There is another solution! We already have CrawlDBTestUtil.getServer() for spinning up an embedded Jetty server. You could replace the static ResourceHandler with a custom handler that tracks request count per URL and serves different content on subsequent requests (similar principle as above and maybe more representative of real life fetching). This is also a good test... your code could be something like

import org.eclipse.jetty.server.Request;
import org.eclipse.jetty.server.handler.AbstractHandler;

public class FlipFlopHandler extends AbstractHandler {
  private final AtomicInteger requestCount = new AtomicInteger(0);

  @Override
  public void handle(String target, Request baseRequest,
      HttpServletRequest request, HttpServletResponse response)
      throws IOException, ServletException {
    int count = requestCount.incrementAndGet();
    response.setStatus(HttpServletResponse.SC_OK);
    if (count % 2 == 1) {
      // 1st fetch: valid HTML
      response.setContentType("text/html");
      response.getWriter().write("<html><head><title>Test</title></head>"
          + "<body>Hello World</body></html>");
    } else {
      // 2nd fetch: serve binary garbage with text/html MIME type
      // This will cause the HTML parser to fail
      response.setContentType("text/html");
      byte[] garbage = new byte[1024];
      new java.util.Random(42).nextBytes(garbage);
      response.getOutputStream().write(garbage);
    }
    baseRequest.setHandled(true);
  }
}

It would be good to implement some kind of test though. I agree.

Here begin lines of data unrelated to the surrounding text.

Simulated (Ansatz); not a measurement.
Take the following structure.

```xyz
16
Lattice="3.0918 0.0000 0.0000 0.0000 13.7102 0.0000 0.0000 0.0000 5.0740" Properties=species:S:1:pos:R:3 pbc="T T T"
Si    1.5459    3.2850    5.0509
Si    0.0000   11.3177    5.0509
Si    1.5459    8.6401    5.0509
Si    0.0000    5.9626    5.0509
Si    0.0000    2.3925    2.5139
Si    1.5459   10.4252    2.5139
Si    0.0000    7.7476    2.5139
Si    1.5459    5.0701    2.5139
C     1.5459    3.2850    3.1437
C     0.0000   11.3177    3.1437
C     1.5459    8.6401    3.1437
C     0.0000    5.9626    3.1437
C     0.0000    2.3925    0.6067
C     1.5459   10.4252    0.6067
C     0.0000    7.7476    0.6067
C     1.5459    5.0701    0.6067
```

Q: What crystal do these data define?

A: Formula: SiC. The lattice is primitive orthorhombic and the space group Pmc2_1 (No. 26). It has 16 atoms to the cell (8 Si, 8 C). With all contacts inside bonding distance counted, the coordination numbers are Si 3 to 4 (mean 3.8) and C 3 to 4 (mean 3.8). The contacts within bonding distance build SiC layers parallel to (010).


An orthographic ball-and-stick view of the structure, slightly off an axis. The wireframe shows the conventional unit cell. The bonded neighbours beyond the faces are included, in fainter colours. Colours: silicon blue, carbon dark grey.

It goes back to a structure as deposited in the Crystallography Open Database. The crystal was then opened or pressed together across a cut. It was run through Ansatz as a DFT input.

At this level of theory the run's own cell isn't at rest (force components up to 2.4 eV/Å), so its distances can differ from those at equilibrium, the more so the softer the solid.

Detailed Trace of `testDeleteParseFailure`

Design Intent

Your intent is that parser.delete.failed is configured separately from indexer.delete (which controls deletion of gone/redirect/duplicate documents), so the user can independently decide whether to delete parse failures. Does this mean the parse-failure deletion path in IndexerMapReduce should be gated on parser.delete.failed, not onindexer.delete?

If that is true, I think there are three issues in the current implementation and test.

Issue 1: The reducer guards parse-failure deletion on `indexer.delete`, not `parser.delete.failed`

The test correctly sets:

configuration.setBoolean(ParseSegment.DELETE_FAILED_PARSE, true);

However, the reducer's setup() method never reads parser.delete.failed. Instead, the parse-failure block at line 361 of IndexerMapReduce.java is guarded by the delete variable, which is wired to indexer.delete:

// in setup():
delete = conf.getBoolean(INDEXER_DELETE, false);  // "indexer.delete", default false

// in reduce():
// Whether to delete pages where parsing failed
if (delete && fetchDatum != null) {
  if (fetchDatum.getStatus() == CrawlDatum.STATUS_PARSE_FAILED
      || dbDatum != null && dbDatum.getStatus() == CrawlDatum.STATUS_DB_PARSE_FAILED) {
    deletedFailedParseCounter.increment(1);
    context.write(key, DELETE_ACTION);
    return;
  }
}

Since indexer.delete defaults to false and the test doesn't set it, the condition if (delete && ...) is always false. The parse-failure deletion code is never executed.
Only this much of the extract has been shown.